My freshman seminar at St. Mary’s college is titled “World of Work”. In class one of the first things that we did was come up with a definition of work. We talked about coerced work, such as slavery, monetary work where you get a paycheck, and non-monetary work, things like cooking dinner for you family, and raising your children.
I would like to explore the different types of monetary work, which I define as physical, brute force work, and thinking or pensive work. I believe that to be truly happy with our work and our lives we must walk a fine line between the world of brute force work and thinking work. I have come to this conclusion based on the personal experiences of my family.
On one end of this spectrum lies my Dad. He has been a truck driver for the past 28 years. He drives 13 hours a day, 1,000 miles a week; delivering one and a half tons of meat every day, pound by backbreaking pound.

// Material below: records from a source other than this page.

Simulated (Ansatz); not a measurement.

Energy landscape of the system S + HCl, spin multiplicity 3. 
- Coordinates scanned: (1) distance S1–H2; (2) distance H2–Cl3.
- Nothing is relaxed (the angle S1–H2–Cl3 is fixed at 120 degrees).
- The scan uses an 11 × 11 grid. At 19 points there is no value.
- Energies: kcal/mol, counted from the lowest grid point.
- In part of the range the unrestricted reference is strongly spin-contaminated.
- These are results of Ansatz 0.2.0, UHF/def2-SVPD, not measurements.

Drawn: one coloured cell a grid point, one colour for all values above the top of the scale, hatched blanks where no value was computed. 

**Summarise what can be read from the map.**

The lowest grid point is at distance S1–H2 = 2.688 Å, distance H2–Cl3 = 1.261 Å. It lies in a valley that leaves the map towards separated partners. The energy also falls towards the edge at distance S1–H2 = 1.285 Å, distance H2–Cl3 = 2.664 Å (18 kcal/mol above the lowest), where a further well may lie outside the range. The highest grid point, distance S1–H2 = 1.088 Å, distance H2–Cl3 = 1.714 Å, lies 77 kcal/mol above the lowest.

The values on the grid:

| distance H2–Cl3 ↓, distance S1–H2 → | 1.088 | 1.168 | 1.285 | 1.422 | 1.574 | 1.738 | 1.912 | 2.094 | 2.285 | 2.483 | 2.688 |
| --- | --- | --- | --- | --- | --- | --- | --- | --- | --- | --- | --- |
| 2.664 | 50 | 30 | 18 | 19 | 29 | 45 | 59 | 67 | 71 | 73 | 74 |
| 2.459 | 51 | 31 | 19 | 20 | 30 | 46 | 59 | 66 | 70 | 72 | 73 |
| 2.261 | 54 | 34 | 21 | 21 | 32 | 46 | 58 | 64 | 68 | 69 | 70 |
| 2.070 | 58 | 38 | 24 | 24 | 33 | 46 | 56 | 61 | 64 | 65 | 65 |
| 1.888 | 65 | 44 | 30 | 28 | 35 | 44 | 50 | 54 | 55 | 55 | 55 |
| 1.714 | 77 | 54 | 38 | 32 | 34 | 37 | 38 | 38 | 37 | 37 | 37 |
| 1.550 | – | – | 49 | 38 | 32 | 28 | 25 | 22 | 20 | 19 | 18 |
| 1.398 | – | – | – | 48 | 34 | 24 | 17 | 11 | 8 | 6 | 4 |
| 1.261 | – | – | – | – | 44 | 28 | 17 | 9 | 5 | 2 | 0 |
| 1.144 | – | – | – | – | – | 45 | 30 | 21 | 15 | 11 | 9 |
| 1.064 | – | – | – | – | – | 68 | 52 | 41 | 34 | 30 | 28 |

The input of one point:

This life of hard work has kept my family from experiencing many of the joys of family life that we might have otherwise indulged in. We never went on vacations, and when the weekend rolled around my dad would often be so tired that we couldn’t even play games together.
My sister lies on what I consider the opposite end of this spectrum of work; She is extremely bright, and seeks out work where she can solve problems by learning and applying her existing knowledge. She is currently doing contract corporate IT for a hotel. Her work consists of high-level problem solving, a lot of interaction with people to understand what they want, and what problems they’re having with their computers. Her work is not without problems; at age 23 she has developed carpal tunnel syndrome, and repetitive stress injuries from typing, and lacks the motor skills and strength that my Dad has developed.
Ever since I was a little kid I unknowingly searched for a medium between these two extremes of work. I pursued technical theater, where I had to mix artistic elements of design, musicality, and esthetics with the physically demanding elements of building sets, hanging lights and running cables.
Most recently in my search for work that is both physically and mentally stimulating, I attended trade school to learn locksmithing. Out of everything that I have experienced, locksmithing, and the trades in general, come closest to median of brute force and thinking work. The first time I cut a mortise, or cavity into a door it took me three hours to slowly and carefully chip away at the edge of the door with a hammer and chisel, and unlike in the world of computers and technology, where correcting a mistake only requires the tap of a few keys, one split second lapse in concentration, one slip of the chisel, could destroy all of my previously perfect work and force me to start all over again.
Aristotle called this search for balance in one’s life the Golden Mean: the equilibrium between excess and deficiency. He called either extreme a vice. I would agree and say that doing either too much physical work, or intellectual work is a vice that will result an unhappy person.
As I was writing this essay I was asked why I was in college, a place strongly associated with intellectual work. I answer them simply, that to find the middle, we must know what lies on both ends. As I proceed through college, and out into the working world I hope to find work that allows me to live this happy medium between physical and mental work that I believe exists somewhere in the word.